In the six years Cindy Sexton has organized the Department of Psychology’s graduation ceremony, she’s seen hundreds of students walk across the stage. This year, she’ll be focused on one student in particular. Her daughter will walk across the stage, marking the completion of her bachelor’s degree in psychology. Watching her own daughter graduate in a ceremony she organized is the culmination of 18 years of perseverance and determination.
Since her daughter, Chelsea Sandy, was 3 years old, Cindy has been saving $25 per paycheck to pay for Chelsea’s college education. At about the same time, Chelsea’s father died and Cindy began working for KU’s psychology department. Over the years, Cindy has worked her way up, from an entry-level position to the office manager. When Chelsea was ready to go college, it was an easy choice to go to KU and study in the psychology department, both of which had been like a second home to her most of her life.
With graduation just around the corner, we asked Chelsea and Cindy about their path to this momentous occasion.
How has your long-time familiarity with KU helped during the college journey?

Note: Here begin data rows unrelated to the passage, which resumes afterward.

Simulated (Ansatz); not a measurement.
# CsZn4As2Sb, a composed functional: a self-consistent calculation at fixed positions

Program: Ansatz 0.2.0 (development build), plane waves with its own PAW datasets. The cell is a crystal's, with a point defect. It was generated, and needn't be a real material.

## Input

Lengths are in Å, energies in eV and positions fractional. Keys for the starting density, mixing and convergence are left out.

Chelsea: It’s nice knowing the professors in the department. I’ve known a lot of them for a lot of my life. I know where everything is and I can walk around and feel confident for the most part here. My favorite KU memory is driving down Jayhawk Boulevard or looking at the skyline and knowing that someday that would be my alma mater. I love looking at all of the buildings and remembering what classes I took in them. I grew up in most of these buildings.
What did it take to get through college, balancing classes, work and family?
Cindy: She’s worked somewhere between 30 to 40 hours a week since she’s been in college. She’s literally always doing homework. She actually does a lot of other stuff on the side. She does baby-sitting, house-sitting, pet-sitting, house cleaning, chauffeur duties. She’s a personal assistant to somebody who needs help with different things. She also does apartment turnover cleaning in the summer. We’re industrious in our house.
Was there ever any question that Chelsea would go to college?
Cindy: I never let there be any doubt. And that’s the other thing about this. Statistically, she shouldn’t be successful. Coming from a one-parent household, by choice or not, especially with that trauma of her dad passing away. All of the odds have been against her. And she is doing it and she’s successful at it.
What’s your advice to other students?
Cindy: Save for college. And even when you’re in college, if you have money to put into the college account, keep doing it.
What are you most proud of?
Chelsea: Graduating (laughs). I feel like that’s the biggest accomplishment. It hasn’t taken me as long as it takes other people. But I think that’s the biggest part of it, that I’m actually doing it in four years. But it’s been really hard. It’s been a lot of extra hours, a lot of homework. My mom has worked in the psychology department since I was three years old so I have literally grown up at the University of Kansas. I don’t remember the first time I walked into a building at KU but I will remember when I walk down the hill and graduate and I think that will be my fondest memory.
Cindy: Dean’s Honor Roll in the fall and the Joseph Petermann Memorial Scholarship. She was in 18 hours in the fall and she got five A’s and a B.
How are you going to celebrate?
Cindy: We’re going to Ft. Lauderdale for 2 ½ days and then we’re taking an eastern Caribbean cruise. We have been saving for and planning for months. We like to snorkel and you just can’t do that in Kansas. Our first cruise was when she graduated from high school. We met people and became friends with them. And they’re going to cruise with us again on this trip. It’s neat because you don’t expect to meet somebody that’s going to be lifelong friends. And they are so thrilled to see this girl graduate. There are people all over that are tied to us and watching her succeed.
Graduating in the Department of Psychology’s ceremony brings a lot of things full circle. How do you think you’ll feel up on stage?
Chelsea: I’ll probably cry but I’ll probably be really happy. I’ll get to relax for a few days.
Cindy: I organize that ceremony from start to finish. Every word they say, every step they take. I get to organize it and she’s going to walk in it this year. How many parents actually get to do that for their kids? My chairperson is actually going to put me in that faculty stage party, wearing regalia and she’s going to say why I’m up there, that I’m a longtime department employee and that I’m part of the stage party because my daughter’s graduating. It’s just so much more significant. It’s my ceremony that she’s going to be involved in. It’s pretty awesome. I just hope I can hold it together.